A Family of Loners

Day 4 post-Christmas with the family. We are yet again in our three separate spheres, our three separate activities.  Today was not all alone. Lunch with my nephew, some pleasantries with my sister, a quick bit of leftover pasta in front of the television, but otherwise, we behaved like good neighbors – pleasant, but no real interaction.

I sit here in the guest bedroom, bemused again at our lack of contact. “Are we all loners?” I ask myself. “I have to write about it again; I’ll do some research first.”  I find this loner test online (https://lonerwolf.com/loner-test/)

I take it, listening to the sounds from Laine’s room down the hall (she’s still on that Downton Abbey marathon) and to Jesse’s laughter in the den as he watches video on his tablet, sharing the high moments with a friend on his cell.

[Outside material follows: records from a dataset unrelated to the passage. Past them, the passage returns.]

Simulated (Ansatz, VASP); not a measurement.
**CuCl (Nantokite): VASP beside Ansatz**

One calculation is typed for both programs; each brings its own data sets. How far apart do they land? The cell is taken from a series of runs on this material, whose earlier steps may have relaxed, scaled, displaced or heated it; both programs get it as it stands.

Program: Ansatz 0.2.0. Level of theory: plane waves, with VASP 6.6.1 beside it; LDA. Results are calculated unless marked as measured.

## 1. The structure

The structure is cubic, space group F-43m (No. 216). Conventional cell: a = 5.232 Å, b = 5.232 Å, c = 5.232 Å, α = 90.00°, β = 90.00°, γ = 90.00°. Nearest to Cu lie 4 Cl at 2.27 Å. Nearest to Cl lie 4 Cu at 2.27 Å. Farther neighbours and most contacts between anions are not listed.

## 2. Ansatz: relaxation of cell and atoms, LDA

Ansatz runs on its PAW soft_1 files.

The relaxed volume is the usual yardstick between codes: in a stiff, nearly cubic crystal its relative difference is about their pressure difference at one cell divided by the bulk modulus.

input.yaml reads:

I score 66 on the loner test. (If you score above 60 you are officially a loner.)  I figured I was going to score high; some of the questions had me pegged.  I clicked “strongly agree” on many of them. Number 20 stuck out – “I would be perfectly happy living by myself, with no human contact whatsoever, for the rest of my days.” I had to click on “strongly disagree.”Maybe the contact I am having with my family right now is not direct, but it’s still human contact. I would miss it if it were gone.So am I with them? Not really. But am I separate from them? Not really. Maybe we are just a family of happy loners, who enjoy our human contact at a distance.